The most important political question in the Democratic race is whether Barack Obama will win the black vote. We forget that in 1988 Jesse Jackson won 13 primaries and caucuses while appealing to a smaller sector of the white vote than Obama does. If Obama were doing as well among African Americans as Jackson did, he’d now be in the lead. He’d sweep the south and probably the nomination.


Yet the African American who has a real chance of becoming president is doing worse among blacks than the one who didn’t. In one national poll, Hillary Clinton was beating Obama 57 to 33 among blacks. If Obama loses the nomination it will be because of the black vote.

The two most common theories for this phenomenon are:
1) Hillary’s women-ness trumps Obama’s black-ness for African American women.
2) Schooled in the obstacles facing blacks, African Americans believe that the nation will not elect a minority as president so they don’t want to waste their vote.

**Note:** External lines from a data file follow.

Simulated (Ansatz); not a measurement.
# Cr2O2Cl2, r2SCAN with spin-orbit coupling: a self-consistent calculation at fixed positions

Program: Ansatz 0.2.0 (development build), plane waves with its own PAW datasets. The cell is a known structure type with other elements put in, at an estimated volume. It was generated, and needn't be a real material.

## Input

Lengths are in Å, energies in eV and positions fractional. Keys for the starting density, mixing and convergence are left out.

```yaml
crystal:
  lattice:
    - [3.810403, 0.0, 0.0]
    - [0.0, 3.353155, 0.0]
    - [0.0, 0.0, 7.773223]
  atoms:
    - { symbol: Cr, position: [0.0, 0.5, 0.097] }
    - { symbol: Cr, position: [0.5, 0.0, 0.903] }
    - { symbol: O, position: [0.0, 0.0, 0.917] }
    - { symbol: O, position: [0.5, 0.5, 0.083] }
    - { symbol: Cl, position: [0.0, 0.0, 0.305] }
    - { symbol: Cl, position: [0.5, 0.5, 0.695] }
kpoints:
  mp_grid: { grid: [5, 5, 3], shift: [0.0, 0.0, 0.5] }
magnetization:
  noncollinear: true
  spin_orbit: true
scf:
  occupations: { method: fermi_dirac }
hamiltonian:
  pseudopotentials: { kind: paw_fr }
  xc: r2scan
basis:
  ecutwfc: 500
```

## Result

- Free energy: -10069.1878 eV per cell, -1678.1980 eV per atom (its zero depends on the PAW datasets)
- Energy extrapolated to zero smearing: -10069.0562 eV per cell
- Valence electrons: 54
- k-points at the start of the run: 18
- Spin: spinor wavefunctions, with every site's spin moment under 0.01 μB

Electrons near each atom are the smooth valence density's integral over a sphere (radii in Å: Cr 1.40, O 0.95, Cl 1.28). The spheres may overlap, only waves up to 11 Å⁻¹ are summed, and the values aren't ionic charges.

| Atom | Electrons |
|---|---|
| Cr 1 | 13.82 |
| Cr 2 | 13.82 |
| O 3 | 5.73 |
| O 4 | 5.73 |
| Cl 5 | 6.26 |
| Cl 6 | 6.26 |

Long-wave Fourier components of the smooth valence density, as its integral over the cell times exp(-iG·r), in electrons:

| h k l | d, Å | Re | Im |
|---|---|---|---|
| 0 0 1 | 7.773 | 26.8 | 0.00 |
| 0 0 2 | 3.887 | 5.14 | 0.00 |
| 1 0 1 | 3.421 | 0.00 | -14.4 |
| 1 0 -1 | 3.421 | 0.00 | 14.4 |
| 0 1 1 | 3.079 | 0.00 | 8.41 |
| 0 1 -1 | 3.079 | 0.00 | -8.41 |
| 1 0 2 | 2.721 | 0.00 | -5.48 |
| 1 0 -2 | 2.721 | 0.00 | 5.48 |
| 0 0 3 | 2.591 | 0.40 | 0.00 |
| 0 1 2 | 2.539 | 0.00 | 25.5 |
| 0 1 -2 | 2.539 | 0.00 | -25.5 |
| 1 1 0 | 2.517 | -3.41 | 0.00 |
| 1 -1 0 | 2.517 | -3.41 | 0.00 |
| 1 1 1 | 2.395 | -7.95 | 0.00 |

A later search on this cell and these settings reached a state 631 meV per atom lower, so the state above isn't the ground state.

That second point reminds me of Jews and Lieberman in 2000. When Lieberman ran as Gore’s Vice President, I remember many older Jews worried that “the country is not ready for a Jewish president.” No group is more pessimistic about discrimination than the discriminated. However, in the end they did vote for the Gore-Lieberman ticket. Once in the voting booth, world-weary pessimism gave way to hope and pride.
How is Obama going about making sure this happens? In part, it’s simply by winning early. They believe that if he wins in Iowa and/or New Hampshire, he’ll convince blacks that he really can be President. But there’s something else. Obama’s campaign has been very faithy, and there’s no voting bloc in the Democratic party that’s more religious than African Americans. So if Obama wins the nomination it will be because he won the black vote, which will happen if his faith-talk helps cancel out the appeal Hillary has among African American women. This formula (Race + Faith > Gender) strikes me as shrewd as it enables him to appeal to African Ameircans powerfully without spending a lot of time on explicitly racial appeals, which could undermine his white support.